The Ariane-5 solid propellant boosters are the largest solid rocket boosters ever produced in Europe.

Weighing 37 tonnes each when empty, they are 31 m high and 3 m in diameter. Each booster, or EAP as they are referred to from the French Etage d'Acceleration à Poudre, can contain about 238 tonnes of propellant. Ariane-5 boosters provide 1100 tonnes of thrust, roughly 92% of the total thrust at liftoff.

Each EAP consists of a steel casing enclosing three segments filled with propellant and joined together. The top segment is loaded with 23.5 tonnes of propellant in Colleferro (Italy), while the middle and bottom segments are filled in the solid propellant production plant (UPG) at the Spaceport. The middle segment contains 107.5 tonnes of propellant and the bottom segment contains 107 tonnes of propellant. Although the casings are only 8 mm thick, they can resist pressures of up to 64 bar.

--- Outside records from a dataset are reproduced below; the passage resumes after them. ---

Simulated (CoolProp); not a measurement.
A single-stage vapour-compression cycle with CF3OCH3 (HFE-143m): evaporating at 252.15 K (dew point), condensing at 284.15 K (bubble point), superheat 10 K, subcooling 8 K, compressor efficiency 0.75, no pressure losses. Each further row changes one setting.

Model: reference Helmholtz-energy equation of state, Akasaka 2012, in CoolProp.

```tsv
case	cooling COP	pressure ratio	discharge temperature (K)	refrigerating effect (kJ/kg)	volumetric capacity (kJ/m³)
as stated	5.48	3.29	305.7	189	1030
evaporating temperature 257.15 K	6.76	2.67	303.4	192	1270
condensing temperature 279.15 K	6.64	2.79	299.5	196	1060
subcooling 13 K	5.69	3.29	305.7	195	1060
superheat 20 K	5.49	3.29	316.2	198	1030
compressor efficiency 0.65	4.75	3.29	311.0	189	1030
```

After arrival of the top segment from Italy, the boosters are assembled at the Spaceport and then anchored to the main cryogenic stage on the launch table. At the base of each booster is the 3.8 m long solid rocket engine nozzle. This can be swivelled up to 7.3° degrees around its axis by a nozzle-actuating unit to vary the direction of thrust. The outer diameter of the nozzle is 3.1 m.

Ariane launcher booster
Ariane launcher booster

Approximately 132 seconds after liftoff, at an altitude of 60 km, pyrotechnic devices free the boosters and separation rockets distance the spent boosters from the main stage. The boosters then continue their trajectory for about 100 km before falling into the Atlantic Ocean, approximately 450 km from the launch site. From time to time, when performance of the launcher allows it, the boosters are equipped with a parachute recovery system. After sea recovery, boosters are examined to check that the stage performed as expected.

It takes 350 milliseconds for the igniter in the upper segment of the booster to ignite the propellant. The radial rate of combustion, from the centre to the exterior of the booster segment, is approximately 7.5 mm/sec. Specific impulse is 262 sec., maximum pressure 64 bar and thrust 5400 kN. Gases from the combustion are expelled at an average flow rate of 2 tonnes/sec.

The propellant has three main constituents:

  • ammonium perchlorate: the oxidiser
  • aluminium powder: acts as the reducer
  • polybutadiene: binder and catalyser

Responsible contractor: EADS/LV (France)
motor: EUROPROPULSION (France-Italy)
nozzle actuators and structures: SABCA (Belgium)
sea-recovery systems: Dutch Space the Netherlands)

The solid propellant production plant (UPG) at Europe’s Spaceport is operated by the French-Italian company REGULUS.